Function: quoted-insert

quoted-insert is an interactive and byte-compiled function defined in simple.el.gz.

Signature

(quoted-insert ARG)

Documentation

Read next input character and insert it.

This is useful for inserting control characters. With argument, insert ARG copies of the character.

If the first character you type is an octal digit, the sequence of one or more octal digits you type is interpreted to specify a character code. Any character that is not an octal digit terminates the sequence. If the terminator is a RET, it is discarded; any other terminator is used itself as input and is inserted.

The variable read-quoted-char-radix specifies the radix for this feature; set it to 10 or 16 to use decimal or hex instead of octal. If you change the radix, the characters interpreted as specifying a character code change accordingly: 0 to 9 for decimal, 0 to F for hex.

In overwrite mode, this function inserts the character anyway, and does not handle octal (or decimal or hex) digits specially. This means that if you use overwrite mode as your normal editing mode, you can use this function to insert characters when necessary.

In binary overwrite mode, this function does overwrite, and octal
(or decimal or hex) digits are interpreted as a character code. This
is intended to be useful for editing binary files.

View in manual

Key Bindings

Source Code

;; Defined in /usr/src/emacs/lisp/simple.el.gz
(defun quoted-insert (arg)
  "Read next input character and insert it.
This is useful for inserting control characters.
With argument, insert ARG copies of the character.

If the first character you type is an octal digit, the sequence of
one or more octal digits you type is interpreted to specify a
character code.  Any character that is not an octal digit terminates
the sequence.  If the terminator is a RET, it is discarded; any
other terminator is used itself as input and is inserted.

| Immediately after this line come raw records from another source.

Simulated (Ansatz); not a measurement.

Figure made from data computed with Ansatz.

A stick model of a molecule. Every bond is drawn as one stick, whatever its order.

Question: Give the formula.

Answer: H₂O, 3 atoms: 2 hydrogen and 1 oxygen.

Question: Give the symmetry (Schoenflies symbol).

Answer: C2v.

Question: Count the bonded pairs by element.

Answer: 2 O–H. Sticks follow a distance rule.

The variable `read-quoted-char-radix' specifies the radix for this feature;
set it to 10 or 16 to use decimal or hex instead of octal.  If you change
the radix, the characters interpreted as specifying a character code
change accordingly: 0 to 9 for decimal, 0 to F for hex.

In overwrite mode, this function inserts the character anyway, and
does not handle octal (or decimal or hex) digits specially.  This means
that if you use overwrite mode as your normal editing mode, you can use
this function to insert characters when necessary.

In binary overwrite mode, this function does overwrite, and octal
\(or decimal or hex) digits are interpreted as a character code.  This
is intended to be useful for editing binary files."
  (interactive "*p")
  (let* ((char
	  ;; Avoid "obsolete" warnings for translation-table-for-input.
	  (with-no-warnings
	    (let (translation-table-for-input input-method-function)
	      (if (or (not overwrite-mode)
		      (eq overwrite-mode 'overwrite-mode-binary))
		  (read-quoted-char)
		(read-char))))))
    ;; This used to assume character codes 0240 - 0377 stand for
    ;; characters in some single-byte character set, and converted them
    ;; to Emacs characters.  But in 23.1 this feature is deprecated
    ;; in favor of inserting the corresponding Unicode characters.
    ;; (if (and enable-multibyte-characters
    ;;          (>= char ?\240)
    ;;          (<= char ?\377))
    ;;     (setq char (unibyte-char-to-multibyte char)))
    (unless (characterp char)
      (user-error "%s is not a valid character"
		  (key-description (vector char))))
    (if (> arg 0)
	(if (eq overwrite-mode 'overwrite-mode-binary)
	    (delete-char arg)))
    (while (> arg 0)
      (insert-and-inherit char)
      (setq arg (1- arg)))))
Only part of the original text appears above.